What are different cultural frameworks?
There are many culture framework models; below are the four most popular ones:
1. The Competing Values Framework
Created in 1983 by Robert Quinn and John Rohrbaugh, this framework helps organizations define forces within the business that either promote or inhibit certain behaviors. This framework provides organizations with an understanding of how culture influences organizational performance and effectiveness
Companies deal with two elements when working towards greater effectiveness. The first is focus, where some companies are more effective when focussing on internal processes, while others are more effective when maintaining an external positioning. The second element is stability, where some organizations are efficient when they show flexibility and are adaptable, while others show efficiency when they have high levels of control and stability.
Cameron and Quinn identified four types of organizational culture:
- Adhocracy culture: The dynamic, entrepreneurial Create Culture.
- Clan culture: The people-oriented, friendly Collaborate Culture.
- Hierarchy culture: The process-oriented, structured Control Culture.
- Market culture: The results-oriented, competitive Compete Culture.
2. Corporate culture model: The McKinsey 7S Framework
This model displays a mixture of seven hard and soft elements, all of which are crucial to the success of a company's culture:
- Hard elements, such as strategy, structure, and systems are easy to map.
- Soft elements, like shared values, style, staff, and skills, are more challenging to define because they constantly evolve. Softer elements have a stronger impact on the business.
All seven elements can be mapped out and then used to determine the potential effect of a change. For example, how would a shift in strategy shape performance? How would an upgrade in technology systems disrupt a team?
3. Corporate culture model: The cultural iceberg model
This model is based on the work of Edgar Schein. The model mirrors an iceberg and contains both visible and invisible aspects. The visible portion includes a company's vision, mission, policies, and external presentations. The hidden portion consists of unwritten rules, relationships, employees' needs, and status, which make up a larger and more important part of the company's culture.

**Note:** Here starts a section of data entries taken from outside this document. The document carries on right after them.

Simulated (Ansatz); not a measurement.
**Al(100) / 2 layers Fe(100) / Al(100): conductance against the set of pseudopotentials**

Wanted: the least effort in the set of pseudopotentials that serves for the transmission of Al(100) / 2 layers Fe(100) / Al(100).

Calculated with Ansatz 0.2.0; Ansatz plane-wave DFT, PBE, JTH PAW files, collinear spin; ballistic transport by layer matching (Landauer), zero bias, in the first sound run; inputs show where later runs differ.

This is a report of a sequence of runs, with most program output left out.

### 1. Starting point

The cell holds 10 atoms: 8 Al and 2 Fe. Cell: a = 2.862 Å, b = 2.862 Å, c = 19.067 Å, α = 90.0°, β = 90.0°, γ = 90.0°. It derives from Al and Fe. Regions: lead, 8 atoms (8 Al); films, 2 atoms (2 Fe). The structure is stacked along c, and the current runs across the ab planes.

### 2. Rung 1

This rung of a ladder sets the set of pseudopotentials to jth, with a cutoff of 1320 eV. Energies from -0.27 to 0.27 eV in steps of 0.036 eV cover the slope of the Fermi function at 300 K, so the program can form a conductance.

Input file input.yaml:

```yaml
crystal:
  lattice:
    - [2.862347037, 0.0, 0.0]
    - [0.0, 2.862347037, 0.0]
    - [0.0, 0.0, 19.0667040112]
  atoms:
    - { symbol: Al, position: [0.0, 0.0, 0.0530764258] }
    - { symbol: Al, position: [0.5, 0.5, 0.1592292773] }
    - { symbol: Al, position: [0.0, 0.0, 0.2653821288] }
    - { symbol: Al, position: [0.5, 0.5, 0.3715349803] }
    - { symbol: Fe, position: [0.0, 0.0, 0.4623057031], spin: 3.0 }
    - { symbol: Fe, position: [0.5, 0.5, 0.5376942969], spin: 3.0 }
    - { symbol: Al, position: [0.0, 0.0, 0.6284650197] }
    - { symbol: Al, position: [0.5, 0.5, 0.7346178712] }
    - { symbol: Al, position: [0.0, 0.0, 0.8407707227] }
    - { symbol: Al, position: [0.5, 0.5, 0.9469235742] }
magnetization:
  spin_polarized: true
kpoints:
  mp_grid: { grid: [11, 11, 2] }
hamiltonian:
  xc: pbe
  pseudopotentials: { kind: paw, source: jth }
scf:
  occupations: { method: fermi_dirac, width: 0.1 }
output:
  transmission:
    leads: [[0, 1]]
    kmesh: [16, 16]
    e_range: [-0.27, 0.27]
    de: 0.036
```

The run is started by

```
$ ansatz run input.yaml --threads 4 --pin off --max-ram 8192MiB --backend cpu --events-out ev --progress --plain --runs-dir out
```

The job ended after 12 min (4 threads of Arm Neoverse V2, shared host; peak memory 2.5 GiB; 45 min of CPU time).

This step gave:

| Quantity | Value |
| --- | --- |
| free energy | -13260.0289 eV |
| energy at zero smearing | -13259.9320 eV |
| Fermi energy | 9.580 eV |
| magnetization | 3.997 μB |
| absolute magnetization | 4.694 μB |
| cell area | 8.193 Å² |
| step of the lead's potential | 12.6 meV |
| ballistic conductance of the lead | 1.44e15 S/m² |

An organization can use this model to shape its culture by addressing the invisible aspects at play by answering questions like: “What do our employees need, and how is our organization currently running?” Surveys and interviews can uncover this information, and changes can then be implemented to achieve the desired results.
4. Corporate culture model: Hofstede's model
Hofstede's model resembles an onion and has four distinct layers for manifesting culture: values, rituals, heroes, and symbols. This model is great if you want to understand how your organizational culture is shaped, but it may be difficult to derive a plan of action from it. Therefore, this model best suits startups and companies at the beginning of their journey when building a culture.